This bowl is the only one besides the national championship game in which both teams are ranked in the top 10 or have fewer than two losses - both are 11-1. The Ducks are No. 4 in the BCS standings and the Big 12 champion Wildcats No. 5.

"The goal all along was to lead this team to a conference championship and a BCS bowl game, and with the unity we showed throughout the season, we were able to accomplish that," Klein said. "Oregon is certainly going to be a tough matchup."

Klein finished third in the Heisman Trophy voting but may have cost himself a shot to win it with season worsts of three interceptions and 39 rushing yards against Baylor. He did bounce back to run for 103 yards and two touchdowns in a 42-24 win over Texas.

The senior rushed for 890 yards and threw for 2,490 this season while totaling 37 TDs, including 22 on the ground.

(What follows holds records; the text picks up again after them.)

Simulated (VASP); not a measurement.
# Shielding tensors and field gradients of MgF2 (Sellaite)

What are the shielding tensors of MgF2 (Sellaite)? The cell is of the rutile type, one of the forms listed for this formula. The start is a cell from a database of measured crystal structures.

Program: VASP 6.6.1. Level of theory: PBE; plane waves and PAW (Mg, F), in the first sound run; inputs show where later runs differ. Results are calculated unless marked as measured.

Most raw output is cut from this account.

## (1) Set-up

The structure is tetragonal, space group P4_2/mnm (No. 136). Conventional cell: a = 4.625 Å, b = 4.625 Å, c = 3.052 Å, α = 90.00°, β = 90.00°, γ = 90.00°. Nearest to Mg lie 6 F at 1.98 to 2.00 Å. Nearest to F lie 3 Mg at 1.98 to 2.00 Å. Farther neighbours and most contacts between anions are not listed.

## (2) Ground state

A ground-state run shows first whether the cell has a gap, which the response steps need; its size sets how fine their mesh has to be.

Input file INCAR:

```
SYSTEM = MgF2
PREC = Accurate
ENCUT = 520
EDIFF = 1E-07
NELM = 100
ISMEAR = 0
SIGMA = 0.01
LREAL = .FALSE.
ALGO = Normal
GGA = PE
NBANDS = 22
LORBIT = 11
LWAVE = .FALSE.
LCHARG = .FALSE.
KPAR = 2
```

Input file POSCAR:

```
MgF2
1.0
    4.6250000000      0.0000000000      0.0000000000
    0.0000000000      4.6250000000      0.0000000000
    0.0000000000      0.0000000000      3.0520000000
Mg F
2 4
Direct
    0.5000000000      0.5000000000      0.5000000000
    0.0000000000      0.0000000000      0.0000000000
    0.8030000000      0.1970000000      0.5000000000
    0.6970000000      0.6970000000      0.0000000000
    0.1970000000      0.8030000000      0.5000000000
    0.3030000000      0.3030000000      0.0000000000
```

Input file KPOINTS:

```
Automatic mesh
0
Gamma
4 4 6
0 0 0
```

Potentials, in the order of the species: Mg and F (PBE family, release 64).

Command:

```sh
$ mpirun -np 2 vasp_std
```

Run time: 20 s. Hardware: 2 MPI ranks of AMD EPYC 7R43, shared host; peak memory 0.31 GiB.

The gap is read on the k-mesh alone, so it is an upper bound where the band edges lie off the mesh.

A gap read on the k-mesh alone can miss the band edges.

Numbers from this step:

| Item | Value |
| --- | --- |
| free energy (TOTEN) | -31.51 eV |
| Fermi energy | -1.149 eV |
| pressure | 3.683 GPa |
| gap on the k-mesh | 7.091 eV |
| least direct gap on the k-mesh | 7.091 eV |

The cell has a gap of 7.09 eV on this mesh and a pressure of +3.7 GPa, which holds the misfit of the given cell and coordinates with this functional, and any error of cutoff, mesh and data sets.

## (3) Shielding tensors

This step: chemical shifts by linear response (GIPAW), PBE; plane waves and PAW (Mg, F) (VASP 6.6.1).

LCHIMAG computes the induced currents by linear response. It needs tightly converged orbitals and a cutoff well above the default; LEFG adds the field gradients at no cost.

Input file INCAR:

"He's awfully good at what he does," Big 12 coach of the year Bill Snyder said, "and he's awfully good as a leader and he's awfully good as a field manager, and he's awfully good in all the physical aspects of the game - and he's a tremendous person."

As good as Klein and the Kansas State offense have been, averaging 40.7 points to rank among the FBS leaders, they were held under 30 four times. Three came during the final seven games as leading rusher John Hubert failed to gain 100 yards in any of them, a mark he reached four times in the first five games.

A consistently dominant ground game helped the Ducks score at least 40 in every game except the Stanford loss. They averaged 50.8 points to rank second nationally behind Louisiana Tech (51.5).

They were third in rushing (323.3 yards per game) as Kenjon Barner - ninth in the Heisman voting - ran for 1,624 yards and 21 touchdowns. The highlight was a 321-yard, five-TD performance in a 62-51 win over Southern California on Nov. 3.

This was the senior's first season as Oregon's featured back.

"He did exactly what we thought he would do. He's had some outstanding performances this year," Kelly said. "... For as young a team as we have offensively, real leader for us on the offensive side of the ball."

Barner will face a Wildcats run defense which held opponents to 99.3 rushing yards per game excluding the Baylor loss when they allowed a stunning 342.

Oregon was regularly vulnerable against the run, giving up at least 190 rushing yards in four of its final seven games.

Both potent offenses must be careful about protecting the ball. The Ducks finished the regular season with an FBS-high 39 forced turnovers and Kansas State caused 31.

Oregon's Marcus Mariota threw six interceptions in 312 attempts compared to 30 TD passes, becoming the Pac-12's first freshman quarterback to make the all-conference first team since USC's Todd Marinovich in 1989. Mariota was picked off once in the last six games, a stretch during which he also showed off his rushing ability with 469 yards.

Klein is the superior runner but less of a threat through the air. He had three TD passes over the final four games and failed to throw for 200 yards in six.

Still, this matchup could provide another memorable, high-scoring Fiesta Bowl like last season when Brandon Weeden led Oklahoma State to a 41-38 overtime win over Andrew Luck's Stanford team.

"Watching the Fiesta Bowl on TV every year, it seems like they always have great matchups, and this one is no different," said Wildcats safety Ty Zimmerman, a third-team All-American who was second in the Big 12 with five interceptions.

As solid as Zimmerman has been, the defensive leader is senior linebacker Arthur Brown. The Big 12 defensive player of the year topped Kansas State in tackles (91) for a second straight season and was named a second-team All-American.

However, he wasn't a Butkus Award finalist like Oregon linebacker Dion Jordan, a possible first-round draft pick who had five sacks and 10 1/2 tackles for a loss. The Ducks defense also features cornerback Ifo Ekpre-Olomu, who led the Pac-12 with six forced fumbles and 19 passes defended.

Oregon, which is facing the Wildcats for the first time, is making an eighth consecutive bowl appearance and fourth straight in a BCS game after winning last season's Rose Bowl. Kansas State has dropped its only four bowl games since 2002, including a 29-16 loss to Arkansas in the 2012 Cotton Bowl as Klein was held to 42 yards on 24 carries.